Former ASX executive and long-time critic of the project Patrick McConnell said the delays were worse than feared.
“Even I’m a bit shocked by the latest announcement. It’s way worse than even I thought given they seem to have kicked the can way down the road to 2025,” Mr McConnell said. “It’s particularly surprising when even a couple of weeks ago they were still saying the work had been done and everything was only a bit delayed.″
Judith Fox, the chief executive of the Australian Stockbrokers and Investment Advisors Association, welcomed the independent assessment of the software and the fact the ASX has identified that more work needs to be done to develop the solutions.
“We welcome that independent assessment of the remaining deliverables, really the timeline is a consequence of needing to look at the technology,” Ms Fox said.
“The new CEO [Ms Lofthouse] has expressed support for the CHESS replacement project but has sought this independent assessment because she wants to give stakeholders more confidence.”
Questions of independence
But Ms Fox warned the delays would be costly for market participants, even with increased certainty over the timeline.
“It’s a step in the right direction because an assessment is a very welcome thing but of course the further delay is in itself very challenging,” Ms Fox said.
“The further delay is extremely challenging for our members because it does imply further costs. They’ve brought on additional resources that will likely sit idle, they’ve allocated existing budgets, not to mention the amount of re-work that will need to be done.”
Some market participants raised questions over Accenture’s true independence, given it is already working with ASX on the implementation of the CHESS replacement project.
An ASX spokesman confirmed Accenture is working with ASX, but said the review would be conducted independently.
“There are members of Accenture working with the ASX on the CHESS replacement project. The review announced today will involve an Accenture team that will be independent from the ones assisting ASX with CHESS replacement,” the spokesman said.

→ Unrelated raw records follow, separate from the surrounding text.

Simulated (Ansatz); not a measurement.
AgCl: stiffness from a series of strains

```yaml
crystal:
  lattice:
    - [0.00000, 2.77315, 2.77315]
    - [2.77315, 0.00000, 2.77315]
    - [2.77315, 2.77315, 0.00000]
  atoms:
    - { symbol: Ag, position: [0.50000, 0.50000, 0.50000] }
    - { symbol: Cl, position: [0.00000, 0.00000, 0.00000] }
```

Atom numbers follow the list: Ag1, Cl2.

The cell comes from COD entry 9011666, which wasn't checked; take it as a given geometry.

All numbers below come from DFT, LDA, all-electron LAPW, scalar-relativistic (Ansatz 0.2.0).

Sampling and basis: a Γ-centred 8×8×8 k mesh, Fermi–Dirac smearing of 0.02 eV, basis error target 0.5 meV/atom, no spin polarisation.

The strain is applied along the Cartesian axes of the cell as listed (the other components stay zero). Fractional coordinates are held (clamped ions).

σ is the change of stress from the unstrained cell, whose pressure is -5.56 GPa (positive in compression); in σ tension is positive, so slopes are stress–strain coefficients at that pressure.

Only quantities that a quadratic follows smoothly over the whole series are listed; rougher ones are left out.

“ASX has engaged EY to assess the terms of reference for the review to ensure appropriate governance arrangements are in place.”
Dave Curran, who was recently appointed an ASX non-executive director despite his role as a mentor for the CHESS replacement project’s boss, Tim Hogben, also spent 16 years at Accenture.
Accenture declined to comment on client matters.
ASX said Accenture will review the timeline for the CHESS implementation project together with New York-based Digital Asset, which is the provider of the distributed ledger technology for the project. But ASX confirmed it will not look at alternative projects or scaled back measures.
The review comes amid growing regulatory and political scrutiny of ASX, after a market outage that halted trading for a full day in November 2020 led to questions about the market operator’s ability to carry out complex upgrades.
ASIC chairman Joe Longo said the new delays were disappointing but flagged the review would help assure market participants on the timeline.
“Given the delays and duration of the project, it is critical that Accenture now undertake this review to provide assurance on the delivery of a resilient replacement for CHESS and a high degree of confidence in a revised go-live date,” Mr Longo said.
“It is important that the Australian financial system is served well by contemporary infrastructure that is efficient, resilient, reliable and scalable to meet existing and future needs of the market and participants.”
RBA governor Phil Lowe echoed Mr Longo’s disappointment, but said, “the review initiated by ASX is an important step in providing assurance that the new CHESS application software will be fit for purpose”.
While many market participants have urged the ASX to scale back its CHESS replacement project and use an “off the shelf” solution rather than build an entirely new system, ASX confirmed it will forge ahead with the current plan.
The review will focus on the timeline, in an attempt to offer more certainty to market participants that need to invest in their own systems to connect with the new technology. It will also provide an independent view on the application and software code built to date, the remaining work to be done and make recommendations on delivering the new system safely.
Ms Lofthouse said ASX is continuing to invest in the aging CHESS infrastructure to strengthen its capacity, speed and resilience to cope with higher trading volumes.
“Existing CHESS remains secure and stable, and continues to perform well as we transition to a replacement CHESS system,” Ms Lofthouse said.
Given the CHESS replacement’s importance to national infrastructure, ASX has been under close regulatory scrutiny and is expected to come before parliament later this year.
Ms Lofthouse said while there has been “significant progress” with the project, the independent review will provide detail of what work still needs to be done.
“CHESS is a critical system, and we must have high confidence in the schedule to deliver new CHESS safely,” she said.
“I know our customers will be as disappointed as I am with the uncertainty about the timeline for completion. I apologise for the uncertainty, and thank them for their close and constructive work with us on this important project.”
ASX first selected Digital Asset Holdings to build the DLT for the CHESS replacement project at the end of 2017, with plans to test in July 2020 and implementation the following year. But since then, the project has been beset with delays and uncertainty.